Getting Containers for AI-LAB
Most applications on AI-LAB run inside containers - self-contained environments that include all the software and dependencies you need. AI-LAB uses Singularity to run containers.
What is a Container?
A container is like a pre-packaged software environment that includes:
- The application (Python, PyTorch, TensorFlow, etc.)
- All required libraries and dependencies
- System tools and configurations
- Everything needed to run your code
Think of it as a complete, portable computer environment that works the same way every time.
Three Ways to Get Containers
- Use pre-downloaded containers - Quickest option
- Download containers - For specific versions
- Build your own container - For custom environments
Which Method Should You Choose?
Method | When to Use | Time Required | Difficulty |
---|---|---|---|
Pre-downloaded | Getting started, common frameworks | Instant | Easy |
Download | Need specific version, latest updates | 10-20 minutes | Easy |
Build | Custom requirements, specific packages | 30+ minutes | Advanced |
1. Pre-downloaded Containers
The easiest way to get started is using containers that are already available on AI-LAB. These are stored in /ceph/container
and are regularly updated.
Available Containers
Check what's available:
ls /ceph/container
Common containers include:
- Python: Basic Python environment
- PyTorch: Deep learning with PyTorch
- TensorFlow: Deep learning with TensorFlow
- MATLAB: MATLAB computational environment
Using Pre-downloaded Containers
You can use these containers directly by referencing their full path:
# Example: Using PyTorch container
/ceph/container/pytorch/pytorch_24.09.sif
Finding the Right Container
To see what's in each container directory:
ls /ceph/container/pytorch/ # See available PyTorch versions
ls /ceph/container/tensorflow/ # See available TensorFlow versions
2. Download Containers
If you need a specific version or container not available in the pre-downloaded collection, you can download containers from online repositories.
Popular Container Sources
- NVIDIA NGC Catalog: Optimized containers for AI/ML
- Docker Hub: Large collection of community containers
Step 1: Find Your Container
NVIDIA NGC Catalog:
- Visit NGC Catalog
- Search for your framework (e.g., "TensorFlow", "PyTorch")
- Click "Get Container" to get the URL
- Copy the URL (e.g.,
nvcr.io/nvidia/tensorflow:24.11-tf2-py3
)
Docker Hub:
- Visit Docker Hub
- Search for your container
- Click on "Tags" to see available versions
- Copy the URL (e.g.,
tensorflow/tensorflow:nightly-jupyter
)
Step 2: Set Up Singularity Environment
Before downloading, configure Singularity for optimal performance:
# Set up directories for Singularity
export SINGULARITY_TMPDIR="$HOME/.singularity/tmp/"

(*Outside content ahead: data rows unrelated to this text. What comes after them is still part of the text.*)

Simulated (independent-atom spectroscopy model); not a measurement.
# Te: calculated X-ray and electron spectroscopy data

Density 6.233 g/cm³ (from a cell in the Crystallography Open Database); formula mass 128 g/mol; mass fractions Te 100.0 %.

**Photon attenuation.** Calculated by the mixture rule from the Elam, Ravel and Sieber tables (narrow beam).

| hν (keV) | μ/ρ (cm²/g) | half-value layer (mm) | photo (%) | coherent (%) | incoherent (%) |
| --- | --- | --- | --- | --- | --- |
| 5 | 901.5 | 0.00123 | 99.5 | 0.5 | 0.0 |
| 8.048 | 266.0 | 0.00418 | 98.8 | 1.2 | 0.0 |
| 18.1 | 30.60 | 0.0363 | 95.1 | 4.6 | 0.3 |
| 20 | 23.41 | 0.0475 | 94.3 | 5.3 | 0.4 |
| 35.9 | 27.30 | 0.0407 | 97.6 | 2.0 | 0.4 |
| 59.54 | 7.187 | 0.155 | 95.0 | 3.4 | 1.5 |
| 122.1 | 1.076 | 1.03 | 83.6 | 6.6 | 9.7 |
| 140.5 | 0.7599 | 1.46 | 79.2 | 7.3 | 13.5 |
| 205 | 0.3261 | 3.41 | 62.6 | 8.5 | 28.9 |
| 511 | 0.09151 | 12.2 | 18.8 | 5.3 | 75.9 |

export SINGULARITY_CACHEDIR="$HOME/.singularity/cache/"
# Create the directories
mkdir -p $SINGULARITY_CACHEDIR $SINGULARITY_TMPDIR
Step 3: Download the Container
Use srun
to download the container (this may take 10-20 minutes):
# Example: Download TensorFlow container
srun --mem 40G singularity pull docker://nvcr.io/nvidia/tensorflow:24.03-tf2-py3
Command explanation:
srun --mem 40G
: Run on compute node with 40GB memorysingularity pull
: Download and convert containerdocker://
: Indicates this is a Docker container URL
Step 4: Use Your Downloaded Container
After download completes, you'll find a .sif
file in your current directory:
ls *.sif # List downloaded containers
Use it just like pre-downloaded containers:
# Example usage
srun singularity exec --nv tensorflow_24.03-tf2-py3.sif python my_script.py
3. Build Your Own Container (Advanced)
For specialized requirements or custom environments, you can build your own containers using Singularity definition files.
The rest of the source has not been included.